Pick a mountain, any mountain. Alpe d’Huez? Add three hairpins and two per cent to its average gradient. Ventoux? Subtract Chalet Reynard and the shop at the summit. Hardknott Pass? Add 11km of distance and 1,100m of elevation. The Galibier or Stelvio? Deduct all the motorised sightseers and overpriced fromage and gelato. What are you left with? Possibly the longest, toughest, quietest European climb you’ve never heard of – Mont Caro in Catalonia, Spain.
It’s a climb so challenging and off-the-beaten-track that the Vuelta a España has never been up it. Spain’s oldest bike race, the Volta a Catalunya, has only been halfway, stopping at a point known as El Portell, ‘The Gateway’. The gateway to what exactly isn’t made clear, but beyond is a landscape too rugged and hostile for the modern comforts that accompany a professional bike race. It’s the domain of Iberian ibex, wild cats, snakes, vultures and eagles, not luxury team coaches and corporate VIP enclosures.

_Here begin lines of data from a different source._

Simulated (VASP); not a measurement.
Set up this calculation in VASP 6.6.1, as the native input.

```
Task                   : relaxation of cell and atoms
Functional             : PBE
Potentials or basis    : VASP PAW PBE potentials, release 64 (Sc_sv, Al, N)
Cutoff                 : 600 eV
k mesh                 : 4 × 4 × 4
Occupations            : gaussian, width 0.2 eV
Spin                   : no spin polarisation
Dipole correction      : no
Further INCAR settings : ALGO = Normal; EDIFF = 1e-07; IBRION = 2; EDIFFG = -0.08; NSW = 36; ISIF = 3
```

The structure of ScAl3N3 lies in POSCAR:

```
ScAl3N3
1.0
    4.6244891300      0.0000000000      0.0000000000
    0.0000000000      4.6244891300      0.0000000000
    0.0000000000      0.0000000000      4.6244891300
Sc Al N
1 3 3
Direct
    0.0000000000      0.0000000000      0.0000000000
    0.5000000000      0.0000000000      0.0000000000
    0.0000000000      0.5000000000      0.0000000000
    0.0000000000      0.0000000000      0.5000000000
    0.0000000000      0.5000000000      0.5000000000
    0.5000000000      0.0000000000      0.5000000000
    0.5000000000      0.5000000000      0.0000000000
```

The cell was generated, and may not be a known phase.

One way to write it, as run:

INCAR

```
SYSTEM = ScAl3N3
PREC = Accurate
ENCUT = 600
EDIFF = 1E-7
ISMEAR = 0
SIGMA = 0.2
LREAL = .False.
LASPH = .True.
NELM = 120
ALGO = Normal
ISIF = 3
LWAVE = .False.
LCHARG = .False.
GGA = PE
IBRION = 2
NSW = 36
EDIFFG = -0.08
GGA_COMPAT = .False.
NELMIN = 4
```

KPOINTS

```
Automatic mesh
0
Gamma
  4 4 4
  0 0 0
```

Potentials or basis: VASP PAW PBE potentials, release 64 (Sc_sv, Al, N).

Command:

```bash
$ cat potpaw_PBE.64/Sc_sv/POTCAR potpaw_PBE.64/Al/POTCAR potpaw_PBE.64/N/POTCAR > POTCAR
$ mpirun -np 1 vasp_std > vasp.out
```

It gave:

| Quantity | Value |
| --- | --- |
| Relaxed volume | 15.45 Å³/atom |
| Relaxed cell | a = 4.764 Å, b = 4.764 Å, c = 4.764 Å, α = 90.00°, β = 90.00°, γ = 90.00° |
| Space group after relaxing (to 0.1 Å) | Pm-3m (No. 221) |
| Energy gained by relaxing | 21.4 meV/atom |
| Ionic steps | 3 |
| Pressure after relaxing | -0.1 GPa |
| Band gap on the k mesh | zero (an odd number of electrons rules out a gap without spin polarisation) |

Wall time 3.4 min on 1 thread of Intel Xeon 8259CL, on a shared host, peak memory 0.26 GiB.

It was almost exactly a year ago that I made it to the summit of Mont Caro and quietly vowed, ‘Never again’
The road is narrow, its surface neglected and crumbling at the edges. The hairpins resemble childlike squiggles rather than precision-engineered arcs, gouged rather than sculpted into the limestone rockface. It’s a climb that is cruel and unforgiving, which rather makes me wonder why I have come back here for a second go.